The benefits of community gardens are many from the availability of sustainable and fresh produce to a healthy hobby for urban dwellers and also the overall improvement of a neighborhood’s curb appeal.
Though for many of Baltimore’s community gardeners, it’s being part of a tight-knit group with a shared goal that drives them to spend time planting, weeding, watering and harvesting their gardens.
(Credit, L. Peltier)
Jenny Kaurinki, one of the founders of the Radnor/Winston community garden, says it best, “Where can you get nine months worth of organic produce for $20 plus one hour of work a week?” The Radnor/Winston community garden recently sprouted when 20 families created the garden on an odd-shaped plot owned by Loyola University Maryland. Loyola supported the idea and even provides the garden’s water source. From 20 raised beds, a bounty of tomatoes, garlic, sweet potatoes and produce grows each season. The members work the entire garden and all share the produce, with three garden beds ear-marked for the local GEDCO’s CARES food pantry. “It’s the only produce some CARES clients eat,” shares Kaurinki.
(Credit, L. Peltier)
Community gardens have their challenges with the top two being a reliable water source and land ownership. To ensure that Baltimore’s community gardens are successful, a few key groups were recently formed that provide community gardens with key resources.
In 2008, the Community Greening Resource Network (CGRN) was formed by The Parks & People Foundation and the University of Maryland Extension program. Patricia Foster, president of the University of Maryland Extension Baltimore City Master Gardeners explains, “Our group of volunteers was helping so many community gardens with the ins and outs of securing land and how to plant a garden that a more comprehensive partnership made sense with The Parks & People Foundation.” Master Gardeners attend a rigorous 13-week horticultural program and once graduated, commit to volunteering each year.
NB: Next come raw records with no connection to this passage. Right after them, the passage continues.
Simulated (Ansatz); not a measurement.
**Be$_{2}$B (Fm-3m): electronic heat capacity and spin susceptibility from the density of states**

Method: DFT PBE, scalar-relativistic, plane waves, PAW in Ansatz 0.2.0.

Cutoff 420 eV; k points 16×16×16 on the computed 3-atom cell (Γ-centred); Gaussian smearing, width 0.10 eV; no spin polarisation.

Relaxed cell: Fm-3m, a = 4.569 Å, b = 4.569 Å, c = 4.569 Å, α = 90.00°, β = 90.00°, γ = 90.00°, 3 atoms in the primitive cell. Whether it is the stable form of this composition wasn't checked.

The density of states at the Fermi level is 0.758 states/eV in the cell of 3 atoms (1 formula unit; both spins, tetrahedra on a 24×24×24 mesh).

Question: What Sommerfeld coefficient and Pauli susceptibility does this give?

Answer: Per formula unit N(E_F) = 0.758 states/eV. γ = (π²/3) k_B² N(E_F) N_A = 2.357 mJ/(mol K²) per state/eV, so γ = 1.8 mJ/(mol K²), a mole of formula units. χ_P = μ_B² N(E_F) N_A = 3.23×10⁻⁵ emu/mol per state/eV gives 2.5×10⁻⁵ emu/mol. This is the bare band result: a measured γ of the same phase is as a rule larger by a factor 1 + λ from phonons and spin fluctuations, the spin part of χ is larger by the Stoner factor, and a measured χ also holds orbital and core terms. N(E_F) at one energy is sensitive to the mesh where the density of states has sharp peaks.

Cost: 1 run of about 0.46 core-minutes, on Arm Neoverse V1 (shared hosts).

CGRN now has over 200 members who pay a $20 fee for access to design, maintenance and expertise. More importantly, the group connects community gardens with the many government and non-profit resources needed to keep a garden going. Anna Evans-Goldstein directs CGRN, “Our most popular events are the ‘Give Away’ days where local nurseries donate their surplus plants and seeds to our network gardeners. Over $70,000 in plant materials have been donated to Baltimore’s community gardens.”
Another key group in Baltimore’s community garden success is Baltimore Green Space. Founded in 2007, Baltimore Green Space acquires community-managed open spaces for its land trust so a community garden has a sense of permanence and can’t later be taken over. Baltimore Green Space also helps gardens access water and provides liability insurance. Miriam Avins, Baltimore Green Space’s founder and executive director, explains, “The Baltimore City government and the Office of Sustainability have been supportive and great to work with in creating workable regulations and programs that support our town’s many community gardens.”
CGRN’s Evans-Goldstein sums up Baltimore’s community gardens best, “These gardens bring our neighbors together in unlikely ways. I’ve spotted people from different backgrounds and different neighborhoods head-to-head chatting about growing radishes. That’s a positive.”
For those that do not know Maryland has become BIG AG and BIG MEAT that exports food more than selling it locally----you don't understand that Maryland run by global corporate neo-liberals and neo-conservatives. Every food industry is global and consolidating as fast as it can. Maryland Crab Meat----sold to the highest Asian bidder----crab cakes in Baltimore restaurants----from Gulf of Mexico or Asia.
Maryland Assembly just passed a law raising the estate tax exemption to $5 million as did Congress so the ability to consolidate and save money is growing. Maryland has tax exemptions for large land owners using land to grow food.....and often that landowner simply pretends to grow food to get that tax credit.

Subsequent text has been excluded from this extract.